On s390x, kernel 2.6.18-128.el5, stap gets the following assertion: stap: offline.c:69: dwfl_offline_section_address: Assertion `mod->e_type == 1' failed. when running the following tests: testsuite/buildok/four.stp testsuite/buildok/nfsd-all-probes.stp buildok/scsi-all-probes.stp buildok/scsi.stp testsuite/buildok/seventeen.stp testsuite/buildok/twentyfive.stp
I fixed the crash in elfutils git, for 0.141 when it comes (soonish). But this hits from a call to dwfl_module_address_section in dump_unwindsyms on the "kernel" (vmlinux) module. IMHO it should not be calling dwfl_module_address_section for any non-ET_REL module (i.e. non-.ko). If that's fixed it won't provoke the bug on the older elfutils libraries.

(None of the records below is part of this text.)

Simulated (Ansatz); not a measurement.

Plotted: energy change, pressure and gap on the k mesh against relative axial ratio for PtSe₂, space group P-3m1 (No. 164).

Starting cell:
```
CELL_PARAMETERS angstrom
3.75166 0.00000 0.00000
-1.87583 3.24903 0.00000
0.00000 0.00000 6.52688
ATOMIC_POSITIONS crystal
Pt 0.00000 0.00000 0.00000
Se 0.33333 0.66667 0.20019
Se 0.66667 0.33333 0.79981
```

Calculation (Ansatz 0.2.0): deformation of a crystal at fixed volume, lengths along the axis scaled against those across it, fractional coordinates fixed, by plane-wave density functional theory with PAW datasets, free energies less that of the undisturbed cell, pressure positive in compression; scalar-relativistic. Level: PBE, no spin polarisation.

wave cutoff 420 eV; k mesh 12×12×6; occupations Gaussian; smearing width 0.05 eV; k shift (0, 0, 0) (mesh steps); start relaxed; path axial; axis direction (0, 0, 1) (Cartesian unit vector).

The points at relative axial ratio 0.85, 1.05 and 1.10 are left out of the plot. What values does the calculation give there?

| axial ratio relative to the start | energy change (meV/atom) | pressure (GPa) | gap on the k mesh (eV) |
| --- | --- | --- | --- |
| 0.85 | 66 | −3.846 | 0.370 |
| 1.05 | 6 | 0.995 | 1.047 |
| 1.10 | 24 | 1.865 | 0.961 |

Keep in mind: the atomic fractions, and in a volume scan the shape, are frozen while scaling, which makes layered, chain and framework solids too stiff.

(In reply to comment #1) > I fixed the crash in elfutils git, for 0.141 when it comes (soonish). > > But this hits from a call to dwfl_module_address_section in dump_unwindsyms on > the "kernel" (vmlinux) module. IMHO it should not be calling > dwfl_module_address_section for any non-ET_REL module (i.e. non-.ko). If that's > fixed it won't provoke the bug on the older elfutils libraries. You are right, that logic was trying too be way too clever, it should just see that dwfl_module_relocations() returned <= 1 relocation sections and then not call it. Fixed in: commit eadbd95761af3c2815e1b36df5a7d18dd28112a4 Author: Mark Wielaard <mjw@redhat.com> Date: Wed Apr 22 12:53:39 2009 +0200 Simplify section size logic. * translate.cxx (dump_unwindsyms): Just check that dwfl_module_relocations() return more than 1 relocation section bases before calling dwfl_module_address_section(). That works fine with 0.140 or before your last elfutils commit. But with your latest fix applied you will hit the new assert in __libdwfl_relocate_value for mod->e_type == ET_REL. The problem is the kernel module which isn't ET_REL. But when dwfl_module_address_section() is called on an ET_REL kernel module it might end up going through resolve_symbol() for that module, which loops through the dwfl->modulelist and ends up trying to call __libdwfl_relocate_value on some kernel module value. The test cases that fail in the above manner, on x86_64, with elfutils tip (19a8e4db) are precisely those of comment #1, on s390, so at least the failures are consistent per platform now.
Unfortunately the workaround still does hit the elfutils (0.137) bug on s390x. But not because we call dwfl_module_relocations() on the kernel module itself. We only call it on an ET_REL kernel module, but as sketched in comment #2 libdwfl still calls __libdwfl_relocate_value() on the kernel module itself when we do that. Will need to think of some other workaround.
buildok/scheduler-all-probes.stp is a different failure: semantic error: no match while resolving probe point kernel.function("__switch_t o") All others occur because they have a probe module.function().
The issue in comment #2 on x86_64 is fixed with the latest elfutils from git, specifically: commit c65558baa0382d59398234c5a05debdc5a98eb1b Author: Roland McGrath <roland@redhat.com> Date: Wed Apr 22 12:29:32 2009 -0700 Fix relocation when symbols are resolved in non-ET_REL modules. Haven't tested on s390x though.
Upgrading to elfutils 0.141 solves this issue also on s390x. A workaround for older elfutils releases would be to rewrite the runtime to collect the kernel module segment sizes at module load time instead of calling dwfl_offline_section_address and storing the section sizes during the translation phase. Some suggestions on how to do this, and why we are currently not doing this, are discussed in the following thread: http://sourceware.org/ml/systemtap/2009-q2/msg00324.html
*** Bug 11753 has been marked as a duplicate of this bug. ***
I've tested this with elfutils-0.152 on 2.6.18-348.el5 s390x, and I see no assertions when running the full buildok.exp testcase.